Art, struggle, dignity and dreams. These are the words that describe the life of Belarusian artist Valery Liashkevich. While the art world is tied to money, he could hardly make any profit from his art. To find out the reasons why, Anastasiya Miroshnichenko followed him and documented his everyday life. Watching the ‘Crossroads’, a Sweden–Belarus co-production, one question comes across everyone’s mind: Is this the life that one deserves?
Valery Liashkevich is a homeless artist who lives at the Gomel railway station in Belarus. He studied to become an artist and teacher, but his life changed forever when his mother died and his brother kicked out of their home. He worked to earn money to make ends meet on his own but one time when he was away from work after receiving permission to do that he was fired. Ever since he has been living in the streets, which was probably much bearable while he was younger, as he says: “It’s difficult to be in the streets at this age.”
Due to the fact that he lives at one of the most visited sites in town almost everyone knows him, not only from the station but also from parks where he sells his artworks. His daily routine is mainly influenced by his passion for painting; he can create all day long. His style is abstract and symbolic, and many self-portraits can be found among his pieces. Even if Valery’s life is far away from the ideal, the one that one deserves or dreams about, he takes it more of a challenge rather than a burden. He is a real philosopher and a “businessmen” when it comes to selling his paintings; he is dreaming about buying a house one day.
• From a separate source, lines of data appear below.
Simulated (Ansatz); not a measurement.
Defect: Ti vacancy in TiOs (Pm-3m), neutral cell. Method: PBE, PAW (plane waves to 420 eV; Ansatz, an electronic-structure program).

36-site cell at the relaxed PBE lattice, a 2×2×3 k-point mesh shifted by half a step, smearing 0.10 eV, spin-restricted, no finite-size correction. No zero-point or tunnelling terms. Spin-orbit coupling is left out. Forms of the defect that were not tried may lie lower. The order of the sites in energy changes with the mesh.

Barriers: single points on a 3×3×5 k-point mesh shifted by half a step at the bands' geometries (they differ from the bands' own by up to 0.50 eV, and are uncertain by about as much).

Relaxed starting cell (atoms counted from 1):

Anastasiya Miroshnichenko’s first documentary – as she states on the Libereco’s website – “was conceived as a charity project to help the homeless artist Valery Liashkevich”. Therefore, it’s barely a surprise that the ‘Crossroads’ shows no one else than him. The viewers accompany him, and they explore the world he lives in. Reality is tough, but Valery always has a smile on his face. The cinematographer goes very close to him, close-ups are frequent, although a fairly great amount of shots presenting the locations visited has been made.
No one can argue that Miroshnichenko and her colleagues did a great job. As a result of their hard work Valery’s artworks were exhibited at the National Art Museum in Minsk, and his dream came true. Thanks to Swedish producer Maclom Dikselius and his company Dixit International the film has been selected by several film festivals, and won some awards.